Ana da Silva: Since the very beginning in 1977, I felt it was important the band to be democratic, but I was also inspired musically by The Beatles, who had different voices and never had one person in the middle of their photos. When we formed the band, I started writing songs and encouraged Gina to write, as well. Then, when Palmolive joined, she brought “Adventures Close to Home” with her, and we encouraged Vicky to write, too. 

Gina Birch: It was always important to us to each have a voice… We are all opinionated but try hard to listen to and accept each other as we are. We realize there is value in our differences and that it makes for something richer.
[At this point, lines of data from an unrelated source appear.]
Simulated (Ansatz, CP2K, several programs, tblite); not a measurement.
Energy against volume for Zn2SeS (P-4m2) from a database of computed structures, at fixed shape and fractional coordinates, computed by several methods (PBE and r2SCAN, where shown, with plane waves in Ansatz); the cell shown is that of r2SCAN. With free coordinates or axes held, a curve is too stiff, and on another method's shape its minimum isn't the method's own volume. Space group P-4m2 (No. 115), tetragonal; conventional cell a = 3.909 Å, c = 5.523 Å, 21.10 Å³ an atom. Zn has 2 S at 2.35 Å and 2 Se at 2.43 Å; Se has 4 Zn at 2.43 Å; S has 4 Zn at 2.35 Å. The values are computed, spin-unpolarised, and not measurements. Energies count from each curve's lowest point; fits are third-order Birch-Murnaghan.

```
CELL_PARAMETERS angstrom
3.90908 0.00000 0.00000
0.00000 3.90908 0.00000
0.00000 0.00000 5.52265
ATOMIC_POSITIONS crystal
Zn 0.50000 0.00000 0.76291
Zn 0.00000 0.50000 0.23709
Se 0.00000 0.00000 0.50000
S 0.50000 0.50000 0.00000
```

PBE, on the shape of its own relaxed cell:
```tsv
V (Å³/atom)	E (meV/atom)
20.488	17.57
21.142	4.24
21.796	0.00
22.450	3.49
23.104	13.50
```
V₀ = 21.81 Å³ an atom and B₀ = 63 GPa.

AD: I love your third record, Moving (1984). The balaphone, layered percussion, and harmonies all call back to the production of Odyshape (1981), but here the production feels like it’s own instrument— the song “Dance of Hopping Mad” is especially wild and wonderful. Looking back on those middle records, what stands out to you?

Gina Birch: In the band, we had fantastic times together, experiencing exciting and lovely things, but it was often fraught with difficulties– young women on the verge of life, with different strengths and qualities which make the band so special but we were often fragmenting… Poetic, political, childlike, adventurous, experimental, stubborn… all these qualities bubbled and boiled and often clashed… and oh, blimey… this was a hard period when we had perhaps forgotten some of the listening-to-each-other qualities. We each produced the songs we initiated and that was our way of coming [to terms] with our internal difficulties at the time. We were all stretching in different ways, discovering new ways of playing, testing out new things, and not necessarily integrating them into the group. 

Ana da Silva: I feel everything we did was an exploration, an adventure, going into the unknown. And, as much as most of the songs sound like they come from us, they also have their own identities, not just because there are several writers, but because we approached each song in a different way. We used different instruments too, keeping the doors open.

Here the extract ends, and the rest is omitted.